Civil defense delays leave O'ahu at risk

What we have here is a failure to communicate — one that has cost the state precious time in the race to boost our disaster readiness.

Advertiser staff writer Mike Gordon last week reported about O'ahu Civil Defense exhorting a roomful of condominium resident managers to take part in a county certification program that identifies where they could establish their own emergency shelter. But, it soon became clear that this program had run aground on the shoals of bureaucracy.

For nearly a year, the city has failed to issue letters of certification to private properties with the potential to shelter their own residents during a hurricane or other natural disaster. The problem, county officials said, was that state Civil Defense authorities had issued a report indicating there would be a plan to revise the standards for judging a building's structural stability and safety. So the county waited. And waited.

Whether state officials knew efforts had stalled is unclear. But does it really matter?

Here are the facts: O'ahu is 60,000 spaces short of what's needed to accommodate residents in a disaster, and while the effort to upgrade public buildings must go on, enlisting the help of private property owners could narrow that gap by about 12,000 spaces.

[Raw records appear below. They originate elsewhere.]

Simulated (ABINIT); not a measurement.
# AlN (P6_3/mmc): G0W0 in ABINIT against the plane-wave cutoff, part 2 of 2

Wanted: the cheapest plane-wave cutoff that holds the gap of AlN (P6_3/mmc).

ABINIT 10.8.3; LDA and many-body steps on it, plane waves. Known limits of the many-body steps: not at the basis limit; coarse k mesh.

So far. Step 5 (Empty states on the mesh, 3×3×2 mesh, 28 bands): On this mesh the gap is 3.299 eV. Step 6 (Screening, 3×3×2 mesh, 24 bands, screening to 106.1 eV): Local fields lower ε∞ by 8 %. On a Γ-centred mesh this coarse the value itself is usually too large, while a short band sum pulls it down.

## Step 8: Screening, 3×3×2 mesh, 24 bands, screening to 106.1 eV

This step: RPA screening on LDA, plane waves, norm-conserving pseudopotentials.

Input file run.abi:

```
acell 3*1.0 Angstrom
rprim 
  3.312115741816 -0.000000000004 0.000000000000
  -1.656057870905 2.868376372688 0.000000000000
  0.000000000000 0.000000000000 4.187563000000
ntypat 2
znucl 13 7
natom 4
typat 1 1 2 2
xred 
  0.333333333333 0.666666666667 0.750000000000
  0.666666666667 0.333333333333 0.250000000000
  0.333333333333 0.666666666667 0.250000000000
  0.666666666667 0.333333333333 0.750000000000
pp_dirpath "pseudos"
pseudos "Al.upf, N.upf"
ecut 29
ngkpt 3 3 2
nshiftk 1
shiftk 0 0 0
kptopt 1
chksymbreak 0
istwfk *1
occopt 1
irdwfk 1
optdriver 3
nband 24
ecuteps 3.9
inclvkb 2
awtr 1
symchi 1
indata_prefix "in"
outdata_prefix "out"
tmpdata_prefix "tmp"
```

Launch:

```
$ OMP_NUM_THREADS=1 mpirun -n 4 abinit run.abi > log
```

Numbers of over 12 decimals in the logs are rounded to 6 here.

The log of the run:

The need for new criteria was raised in a state report delivered to lawmakers late last year. The report called for a structural analysis of state shelters, but also favored a similar review for private shelter facilities.

At that point, the whole push to create more private shelters ran out of steam. It's appalling that this could happen while the Hurricane Katrina debacle was still fresh in everyone's mind.

Saddled with fewer contractual complications than government agencies face, private property owners could move more quickly to create an in-house shelter, relieving the burden on public facilities.

The idea of involving them as partners in our civil defense makes perfect sense, while these delays are pointless.

It could all be cleared up in a month with a few phone calls, officials said, and one productive meeting.

Fine. Pick up the phone, people. Get it done.